Venture Global LNG Inc. has netted another sales and purchase agreement (SPA) for its proposed Plaquemines liquefied natural gas (LNG) terminal with a major Asian buyer, pushing the project’s contracted offtake to the 80% mark.
A 1 million metric ton/year (mmty) 20-year contract was announced Wednesday with a subsidiary of Malaysia’s state-owned Petroliam Nasional Berhad, aka Petronas. The contract could lift contracted offtake at the project proposed just south of New Orleans to 16 mmty of a 20 mmty nameplate capacity.
The contract with Petronas LNG Ltd. is a first with the company, which Venture Global CEO Mike Sabel said creates a “significant expansion” of its customer base in Asia.
“…we particularly look forward to Petronas bringing our competitive, lower-carbon energy into Southeast Asia, a region with rapidly growing gas demand,” Sabel said.
On Tuesday, the company announced a combined 2 mmty in agreements with ExxonMobil’s Asian LNG trading arm, 1 mmty of which will come from Plaquemines. Venture also locked in a combined 4 mmty in 20-year agreements with China Petroleum & Chemical Corp. for the Louisiana project.
The company has inked several new deals this year as geopolitical impacts to the global LNG market continue to boost proposed U.S. infrastructure.
In a recent study, Enverus reported that 19 mmty of capacity from North American projects has been snapped up since Russia invaded Ukraine in February. More than 80% of those volumes were secured in March.
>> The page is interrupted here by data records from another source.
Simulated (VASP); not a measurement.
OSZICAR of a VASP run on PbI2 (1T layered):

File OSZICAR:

Enverus’ Al Salazar, senior vice president of intelligence research, said the future prospects of U.S. projects adding capacity in the near term is limited, which “changes the outlook significantly for the next tier of projects, and less commercially advanced projects likely benefit the most from the current market environment.”
Plaquemines, along with the third phase of Cheniere Energy Inc.’s Corpus Christi LNG and the Woodfibre LNG project in Canada, are expected to add 32.6 mmty in North American export capacity by 2025, according to Enverus.